Le Violon d’Ingres
Christian Constant has a mini-empire of restaurants in the 7th arrondissement, taking over an entire side of a city block. On one corner is the Café Constant, bookended by his upscale bistro, Le Fables de la Fontaine. Violon d’Ingres was his high-end joint in the middle until he decided to go ‘downmarket’ and turn it into a more everyday dining experience. With linen table runners replacing the starched tablecloths and waiters shucking their Hugo Boss togs (which the menu duly noted), the food is some of the best in town and now it’s more accessible to many more diners.
I had a terrific roasted Guinea fowl braised in a casserole, and learned an obscure new French word; “luttée”, which I thought meant ‘fight’ (lutte), although here it meant a luting paste.
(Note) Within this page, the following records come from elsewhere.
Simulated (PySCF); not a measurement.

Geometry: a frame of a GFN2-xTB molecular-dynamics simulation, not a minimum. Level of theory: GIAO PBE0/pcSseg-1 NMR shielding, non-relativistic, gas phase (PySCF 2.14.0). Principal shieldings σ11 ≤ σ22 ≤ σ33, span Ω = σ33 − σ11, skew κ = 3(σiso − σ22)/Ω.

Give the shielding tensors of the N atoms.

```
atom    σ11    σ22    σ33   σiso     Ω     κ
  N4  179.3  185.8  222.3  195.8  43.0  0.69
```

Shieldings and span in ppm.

They’d given us both English and French menus, and the morel mushrooms with my Guinea fowl were just noted as ‘mushrooms’ on the English menu and the little crinkly fellas I got were much better than les champignons de Paris, white button mushrooms: an anglophone might have dissed this and ordered something else, which is yet another reason to learn French. Or English.
(I’m still working on both…)
After the waiter scraped off the luting paste (in spite of my grammatical errors and typos, see how educational this blog is?), lifting the lid off the casserole, my lunch was carefully, and generously, spooned on to my plate. Our server was extremely charming and handsome—even without his Hugo Boss outfit—in addition to teaching me that there’s no such thing in France as a ‘fighting casserole’. Studded in the sauce he spooned over my pintadeau were little cublets of tender foie gras. A superb dish.
My friend ordered correctly-cooked slices of rare duck breast with star anise that she pronounce “excellent.” Since I don’t do the vexing “everyone take a bite, and pass the plates around the table” thing (fyi, in case you ever dine with me: I don’t pass my plate, I don’t want a bite of food off your plate, and I don’t want people grabbing food off my plate while I’m eating), I took her word for it.
Call me crazy—or whatever, but I do believe in sharing desserts.
So we ended by splitting a sky-high, billowy Vanilla Soufflé, served with a warm pitcher of salted butter caramel sauce. The soufflé tasted a bit too much of vanilla “aroma”, in addition to the bean, which is common to use in Europe, although I prefer extract. But it was such a gorgeous dessert, I had to show it to you—twice. (To make it up to you for no pics of the waiter, who did eventually confess that he was wearing Hugo Boss socks.) And with the warm sauce, we were fighting for the last bits at the bottom. Aversion to sharing be damned.
Moderately-priced, you can choose 3 courses from a rather varied menu, to create your own menu. Which, I should warn you, is a lot of food.
So go hungry, or go à la carte.
(Just next door, is owner Christian Constant’s restaurant Les Cocottes, a bustling spot where Alsatian-style casseroles are served either at the long counter, or at high tables, at very reasonable prices. Almost like a Parisian sushi bar, but with French cooking.)